Releases: Open-Security-Mapping-Project/ice_detention_scraper
1.1.0-alpha1
Large rewrite of the ice_detention_scraper, many thanks to @johnseekins and a couple volunteers who tested the many new refinements and additions. This brings us up to more than 190 facilities, many of them not managed by ICE directly but still part of their network.
Generally this release should be okay for use. It has been tested in various modes.
The scraper can now obtain and present data including how many detainees are in the facilities. To address the poor and incorrect postal addresses provided by ICE there are a ton of manually matched addresses. The project now uses uv and mise to orchestrate Python containers. An additional ICE detention facility spreadsheet that is updated about 2x a month is now downloaded and parsed to get this more detailed facility data.

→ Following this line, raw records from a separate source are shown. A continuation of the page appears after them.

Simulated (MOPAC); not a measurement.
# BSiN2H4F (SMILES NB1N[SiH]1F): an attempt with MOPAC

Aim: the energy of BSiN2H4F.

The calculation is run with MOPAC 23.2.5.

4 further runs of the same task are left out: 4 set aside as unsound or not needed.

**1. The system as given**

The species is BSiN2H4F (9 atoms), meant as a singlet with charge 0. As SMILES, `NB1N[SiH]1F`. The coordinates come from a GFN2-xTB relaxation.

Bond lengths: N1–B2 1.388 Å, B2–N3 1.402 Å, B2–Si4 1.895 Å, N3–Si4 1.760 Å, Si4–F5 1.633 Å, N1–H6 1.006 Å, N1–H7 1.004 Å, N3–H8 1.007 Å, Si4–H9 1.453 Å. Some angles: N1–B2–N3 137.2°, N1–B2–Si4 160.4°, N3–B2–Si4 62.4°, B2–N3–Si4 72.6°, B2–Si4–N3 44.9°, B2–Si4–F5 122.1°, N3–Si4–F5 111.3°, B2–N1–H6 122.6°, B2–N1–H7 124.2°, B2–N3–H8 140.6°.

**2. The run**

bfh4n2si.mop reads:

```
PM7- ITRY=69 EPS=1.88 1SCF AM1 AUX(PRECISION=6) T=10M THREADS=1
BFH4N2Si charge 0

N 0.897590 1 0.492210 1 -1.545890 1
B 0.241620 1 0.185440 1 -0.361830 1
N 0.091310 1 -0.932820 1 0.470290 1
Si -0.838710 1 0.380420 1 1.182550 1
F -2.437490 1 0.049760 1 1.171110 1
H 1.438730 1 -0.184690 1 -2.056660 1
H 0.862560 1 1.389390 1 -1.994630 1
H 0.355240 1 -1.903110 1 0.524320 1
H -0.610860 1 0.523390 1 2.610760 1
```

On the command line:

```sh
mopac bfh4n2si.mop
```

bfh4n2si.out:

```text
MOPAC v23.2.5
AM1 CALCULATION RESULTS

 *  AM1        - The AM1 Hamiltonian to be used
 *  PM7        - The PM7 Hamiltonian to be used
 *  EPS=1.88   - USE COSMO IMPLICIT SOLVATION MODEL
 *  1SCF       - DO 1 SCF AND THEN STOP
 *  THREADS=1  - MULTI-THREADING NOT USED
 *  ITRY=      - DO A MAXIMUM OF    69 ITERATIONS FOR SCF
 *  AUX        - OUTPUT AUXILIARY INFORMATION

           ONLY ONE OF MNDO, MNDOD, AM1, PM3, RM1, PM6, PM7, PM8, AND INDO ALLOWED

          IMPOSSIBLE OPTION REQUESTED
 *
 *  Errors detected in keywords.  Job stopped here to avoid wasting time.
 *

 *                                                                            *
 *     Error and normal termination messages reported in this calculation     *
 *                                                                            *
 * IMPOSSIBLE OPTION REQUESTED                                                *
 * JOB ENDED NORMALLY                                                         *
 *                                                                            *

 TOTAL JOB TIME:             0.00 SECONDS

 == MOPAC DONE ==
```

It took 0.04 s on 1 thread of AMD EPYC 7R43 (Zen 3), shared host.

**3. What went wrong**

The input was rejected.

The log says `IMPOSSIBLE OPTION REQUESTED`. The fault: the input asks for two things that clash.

Export formats are now expanded! json is an option and more are in the works.
The --load-existing option is mainly intended for developers and has been trimmed to 20 facilities.
In the enrichment process there is much improved searching around the names and 'stemming' them to look for alternatives in OpenStreetMap and Wikipedia, which should make it easier to find.
For developers and overall maintainability, there is better type safety tools, git commit hooks for checking code quality, and dependabot integration. Please see the readme.md for additional details on all this.
If you want to help check out the issue queue and the pull requests.
Known issue
- the flags for
--debug-wikipedia,--debug-osm,--debug-wikidataare not currently working. They will just kick a notice at you. ( #19 )
What's Changed
- Improve project structure some by @johnseekins in #14
- Bump ruff from 0.12.12 to 0.13.0 by @dependabot[bot] in #21
- Bump polars from 1.33.0 to 1.33.1 by @dependabot[bot] in #20
- fix default data so --load-existing works without enrich by @johnseekins in #22
- update sheet from ice.gov (as it gets updated weekly) by @johnseekins in #25
- shrink default data set to a random subset of all facilities by @johnseekins in #26
- find pages to scrape rather than hard-coding by @johnseekins in #28
- Bump mypy from 1.17.1 to 1.18.1 by @dependabot[bot] in #30
- Bump types-requests from 2.32.4.20250809 to 2.32.4.20250913 by @dependabot[bot] in #29
- more matching fixes by @johnseekins in #33
New Contributors
- @johnseekins made their first contribution in #14
- @dependabot[bot] made their first contribution in #21
Full Changelog: 1.0.0...1.1.0-alpha1
v1.0.0
ICE Detention Facilities Scraper - Initial Release 1.0.0.
ICE Detention Facilities Data Scraper and Enricher, a Python script managed by the Open Security Mapping Project.
In short this will help identify the online profile of each ICE detention facility. Please see the project home page for more about mapping these facilities and other detailed info sources.
This script scrapes ICE detention facility data from ICE.gov and enriches it with information from Wikipedia, Wikidata, and
OpenStreetMap.
The main purpose right now is to identify if the detention facilities have data on Wikipedia, Wikidata and OpenStreetMap, which will help with documenting the facilities appropriately. As these entries get fixed up, you should be able to see your CSV results change almost immediately.
You can also use --load-existing to leverage an existing scrape of the data from ICE.gov. This is stored in data_loader.py and includes the official current addresses of facilities. (Note ICE has been renaming known "detention center" sites to "processing center", and so on.)
Please see the README.md for additional information.